While the computer-readable medium 322 is shown in an example embodiment to be a single medium, the term “computer-readable medium” should be taken to include a single medium or multiple media (e.g., a centralized or distributed database, or associated caches and servers) able to store instructions (e.g., the instructions 324). The computer-readable medium 322 may include any medium that is capable of storing instructions (e.g., the instructions 324) for execution by the machine and that causes the machine to perform any one or more of the methodologies disclosed herein. The computer-readable medium 322 may include, but not be limited to, data repositories in the form of solid-state memories, optical media, and magnetic media. The computer-readable medium 322 does not include a transitory medium such as a signal or a carrier wave.

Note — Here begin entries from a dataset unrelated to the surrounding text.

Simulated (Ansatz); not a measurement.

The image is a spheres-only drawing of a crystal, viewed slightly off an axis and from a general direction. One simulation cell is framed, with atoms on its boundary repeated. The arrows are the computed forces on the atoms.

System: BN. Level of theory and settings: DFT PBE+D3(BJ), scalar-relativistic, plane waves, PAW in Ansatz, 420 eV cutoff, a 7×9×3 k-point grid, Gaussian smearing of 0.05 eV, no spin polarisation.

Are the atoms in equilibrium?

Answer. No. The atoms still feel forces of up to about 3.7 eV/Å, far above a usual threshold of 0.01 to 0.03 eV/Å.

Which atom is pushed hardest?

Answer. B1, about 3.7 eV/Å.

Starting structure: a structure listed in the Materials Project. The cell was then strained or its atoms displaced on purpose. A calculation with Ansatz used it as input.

Example of a CompilerThe user device 1602 comprises any electronic computing device, such as a personal computer, laptop, or workstation, which uses an Application Program Interface (API) 1604 to construct programs to be run on the processor 1620. The server 110 receives a program specified by the user at the user device 1602 and compiles the program to generate a compiled program 1614. In some embodiments, a compiled program 1614 enables a data model for predictions that processes input data and makes a prediction from the input data. Examples of predictions are category classifications made with a classifier, or predictions of time series values. In some embodiments, the prediction model describes a machine learning model that includes nodes, tensors, and weights. In one embodiment, the prediction model is specified as a TensorFlow model, the compiler 1612 is a TensorFlow compiler and the processor 1620 is a tensor processor. In another embodiment, the prediction model is specified as a PyTorch model, the compiler is a PyTorch compiler. In other embodiments, other machine learning specification languages and compilers are used. For example, in some embodiments, the prediction model defines nodes representing operators (e.g., arithmetic operators, matrix transformation operators, Boolean operators, etc.), tensors representing operands (e.g., values that the operators modify, such as scalar values, vector values, and matrix values, which may be represented in integer or floating-point format), and weight values that are generated and stored in the model after training. In some embodiments, where the processor 1620 is a tensor processor having a functional slice architecture, the compiler 1612 generates an explicit plan for how the processor will execute the program, by translating the program into a set of operations that are executed by the processor 1620, specifying when each instruction will be executed, which functional slices will perform the work, and which stream registers will hold the operands. This type of scheduling is known as “deterministic scheduling”. This explicit plan for execution includes information for explicit prediction of excessive power usage by the processor when executing the program.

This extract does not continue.